For strings and such it seems like it would pessimize more common use cases than not, as the common case for strings is often small strings, and there the overhead of COW would tend to far outweigh the cost of simply copying the small string. A small buffer optimization makes much more sense to me there to avoid the heap allocation in such cases instead of the string copies.

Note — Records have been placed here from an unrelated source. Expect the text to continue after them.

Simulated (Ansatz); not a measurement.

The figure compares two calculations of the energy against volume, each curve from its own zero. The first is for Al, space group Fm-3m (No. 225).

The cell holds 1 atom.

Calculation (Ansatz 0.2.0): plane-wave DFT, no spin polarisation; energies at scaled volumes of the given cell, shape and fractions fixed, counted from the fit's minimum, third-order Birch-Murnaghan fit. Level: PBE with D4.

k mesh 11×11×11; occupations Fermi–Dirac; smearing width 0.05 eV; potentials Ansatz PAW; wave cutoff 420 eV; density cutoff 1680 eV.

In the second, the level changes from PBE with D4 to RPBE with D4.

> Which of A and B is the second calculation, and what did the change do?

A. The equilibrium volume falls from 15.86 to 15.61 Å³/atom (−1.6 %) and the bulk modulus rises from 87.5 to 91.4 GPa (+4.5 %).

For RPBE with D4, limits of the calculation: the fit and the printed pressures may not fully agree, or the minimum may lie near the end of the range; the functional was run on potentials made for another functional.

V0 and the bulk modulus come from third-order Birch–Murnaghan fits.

If you have a heftier object, however, like an android, and you wanted to copy it and just replace its cybernetic arm, COW seems quite reasonable as a way to keep a mutable syntax while avoiding the need to deep copy the entire android just to give the copy a unique arm. Making it just immutable as a persistent data structure at that point might be superior, but a "partial COW" applied on individual android parts seems reasonable for these cases.

In such a case the two copies of the android would share/instance the same torso, legs, feet, head, neck, shoulders, pelvis, etc. The only data which would be different between them and not shared is the arm which was made unique for the second android on overwriting its arm.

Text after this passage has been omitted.